What is indefensible is the Crown Estate Commissioners’ control of the Scottish sea bed out to the 200 mile limit – and the resulting revenues from activities involving that sea bed – whose surpluses go direct to the UK Treasury.

In July last year, UK Treasury Secretary, Danny Alexander, announced that the Scottish Government was to set up a Coastal Communities Fund which would receive and distribute 50% of the revenues the Crown Estate Commissioners receive from the coastal waters of each of the four home nations. Each would receive half of the revenues derived from its own waters.

This followed the concurrence of the Westminster Scottish Affairs Committee with the view from the Scottish Government that the affairs of the Crown Estate Commission were less transparent than they should be.

The Committee, predictably, did not concur with the Scottish Government’ s view that Crown Estate Commission revenues drawn from Scottish rights and assets held in the portfolio known as ‘the Crown Estate’ should be devolved to Scotland in their entirety.

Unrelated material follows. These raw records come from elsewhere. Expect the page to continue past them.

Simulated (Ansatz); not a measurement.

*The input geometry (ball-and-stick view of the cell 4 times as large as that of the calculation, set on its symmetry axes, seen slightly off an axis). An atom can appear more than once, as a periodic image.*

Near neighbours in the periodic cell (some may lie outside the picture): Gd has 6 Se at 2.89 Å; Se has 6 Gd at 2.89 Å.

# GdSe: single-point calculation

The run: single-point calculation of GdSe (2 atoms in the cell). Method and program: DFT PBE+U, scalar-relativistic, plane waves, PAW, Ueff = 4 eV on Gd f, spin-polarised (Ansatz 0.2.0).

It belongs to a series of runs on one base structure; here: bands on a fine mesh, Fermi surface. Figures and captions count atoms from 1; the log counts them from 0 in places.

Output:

To our mind, as detailed in the analysis of the situation we published at the time of this announcement, there were real problems in the UK government’s very loose definition of the ‘coastal communities’ that would benefit from the fund. This would make it possible for Edinburgh and Glasgow to argue, with logic, that they have a legitimate clai on the resource.

The amounts involved were also less than myth had suggested.  In 2010 Scottish marine revenues were £7.8 million, with £3.9 million to come to Scotland in the first disbursement from the Coastal Communities Fund.

However, there seems to be confusion in how this fund is being administered and how transfer of control is being managed.

On Friday (11th May 2012) there were two parallel issues that give rise to concern on different fronts.

Devolved or retained assets

Earlier – in March this year, Westminster MPs said that the Crown Estate’s control of 50% of Scotland’s coast and almost all the seabed should be devolved to local authorities via the Scottish Government.

But on Friday 11th May the Crown Estate Commissioners announced that they are running two pilot schemes to test what they call ‘Local Management Agreements’. The very terminology indicates that this is no more than a hanging on to central control which the commission clearly intends to control and ‘licence’.

The pilot projects are with Portree Moorings Association on Skye and Comann na Mara at Lochmaddy, on North Uist.

What is being celebrated as progress is a decoy for the retention of improper control.

Control of the Coastal Communities Fund

On the same day, Dr Michael Foxley, until the recent local authority elections, Leader of Highland Council, made a public move to have the Coastal Communities Fund removed from the BIG Lottery Fund control.

We had been unaware that the Coastal Communities Fund has been placed within the control of the BIG Lottery Fund – a position which, however convenient, is quite improper.

The revenues from the Scottish coast and sea bed are earned revenues carrying entitlements for coastal communities. They are a right, not a boon.

The BIG Lottery Fund is revenue from gambling and is disbursed as ‘extras; to good causes, with no specific entitlements.

The two are utterly incompatible.

The decision to locate the Coastal Communities Fund within the BIG Lottery Fund  – just because it has distribution mechanisms in place – is allied to the sort of conceptual muddling that characterises the current UK Government.

Lord Leveson corrected this habit sharply when he said last week that he would not ultimately pronounce on whether or not the Culture Secretary, Jeremy Hunt, had breached the Ministerial Code of Conduct in the matter of his relations with News International over its move to take over BSkyB.

Rightly, Lord Leveson pointed out that his enquiry was not a general purpose enquiry on standards but had specific terms of reference he intended to stay within.

The same need for clear boundaries applies here.

The BIG Lottery Fund has a specific remit for dealing with part of the ‘common good’ revenues from the national lottery.

The Coastal Communities Fund is earned income from the land and seabed of coastal communities who are entitled to those revenues and should not have to beg for them from a body shelling out a percentage of national gambling revenues.

Were this to be the case, applications to the BIG Lottery for awards from this fund would also be made under schemes and criteria not in tune with the immediate needs of specific coastal communities. These communities would have to apply for and apply any grants awarded to schemes that were not local priorities – which would remain unaddressed.

Dr Foxley proposed that the Coastal Communities Fund money should go to regional boards led by councils and including Highlands and Islands Enterprise and Community Land Scotland.

This, however, smacks very much of the sort of cabal that runs BIG Lottery Scotland’s Communities Fund and has tended to run its own agenda.

The criteria for resolving this unsatisfactory muddle should include the lowest possible administration costs and the highest possible level of direct community responsibility.